The jackoff excursions on Psychotica's Espina are even more pretentious, and their hype is even easier to distrust. A life-size ad for safe sex (if not abstinence) who dresses like an albino salamander wrapped head to toe in latex, creepy front-creature Pat Briggs was an original Rent cast member, and there was a fiberglass display of him in Cleveland's Rock and Roll Hall of Fame before he even put out his first album - which hardly anybody bought, despite a main-stage Lollapalooza slot and at least one memorable song that traded death-rock whining about cat torture with witchy Johnny Rotten sneers from some cockney reggae woman. Psychotica's new CD relegates them to a smaller label, and tracks 2 through 5 aren't much more than vacant thudding sludge.
But the opener, "Ding Dong Dead," a stentorian Sisters of Mercy parody keyed around an a-cappella-churchbell hook, is cute in its own dumb way. And the album's surprisingly moving final four tracks encompass Station to Station Bowie disco, Bach-like fugue notes, instrumental Jamaican psychedelic pennywhistle dub, weirdly slimy strum-and-sound-effect-rhythmed nasal rapping about soup lines and digging ditches, and a cover of Donna Summer's version of "MacArthur Park" where Briggs alternately winds vocal hips like Axl Rose and wails like he wants to be the girl who left the most cake out in the rain.
Unfortunately, Briggs' biggest vocal influence overall is the deep-voiced not-much-fun-anymore David Bowie of the '80s. Hutch Walker imitates a younger and more palatable Bowie on 10 Speed's 10 Speed. His school day's insane, his work's down the drain, and unlike all the other glam revisionists I've tallied, his L.A.-based trio (with Soviet-born bassist) really kicks - it sounds like they drink a lot of coffee. Their interspersion of butch cock-rock growling with girly soul-food falsettos feels emotionally convincing, too, even though they're obviously joking.
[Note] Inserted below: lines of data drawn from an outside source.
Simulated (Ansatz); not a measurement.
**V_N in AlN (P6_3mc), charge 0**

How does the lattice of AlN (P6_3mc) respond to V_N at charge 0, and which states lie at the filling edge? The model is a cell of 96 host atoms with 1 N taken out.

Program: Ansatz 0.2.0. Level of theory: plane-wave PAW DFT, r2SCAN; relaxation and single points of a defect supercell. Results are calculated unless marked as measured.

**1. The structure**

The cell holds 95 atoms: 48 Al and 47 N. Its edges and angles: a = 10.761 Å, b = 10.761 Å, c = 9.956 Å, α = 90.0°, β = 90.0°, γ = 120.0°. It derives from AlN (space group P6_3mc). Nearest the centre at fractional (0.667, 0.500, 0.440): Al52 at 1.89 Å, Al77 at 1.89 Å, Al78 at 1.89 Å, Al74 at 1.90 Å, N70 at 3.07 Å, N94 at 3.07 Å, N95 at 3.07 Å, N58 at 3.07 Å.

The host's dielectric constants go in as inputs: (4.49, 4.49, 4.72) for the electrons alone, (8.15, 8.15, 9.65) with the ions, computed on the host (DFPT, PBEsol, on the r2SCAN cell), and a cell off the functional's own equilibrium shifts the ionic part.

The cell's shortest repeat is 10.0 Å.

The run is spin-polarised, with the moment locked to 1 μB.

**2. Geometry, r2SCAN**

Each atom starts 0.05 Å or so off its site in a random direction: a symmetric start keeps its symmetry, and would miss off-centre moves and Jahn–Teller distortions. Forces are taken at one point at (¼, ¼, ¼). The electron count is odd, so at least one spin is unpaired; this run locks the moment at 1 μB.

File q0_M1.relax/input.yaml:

10 Speed's pinnacle is the gear-switching rocketman fantasy "Space Queen," which name-drops Barbarella and Gidget and Luke Skywalker; their funky number about suicidal psychopathic girlfriends makes for some righteously wired rock & roll hoochie-koo as well. Their 16th-note chunkachunka beats and radar riffs are straight off Urge Overkill's Saturation album from a few years back, and their circular logo flirts with U.O. plagiarism too. Between Marc Bolan threads and limited-edition red-leather bike-seat-cum-Marshall-amp CD sleeve, 10 Speed probably have 1998's most glam sense of fashion. They taste a bit too vanilla to match Urge Overkill's (much less Mott the Hoople's) songwriting skills, though. So in the long run, like all of these nuevo-glam platters, their shiny little disc sounds pretty good when it's on, but it's somewhat hard to care about it when it's not.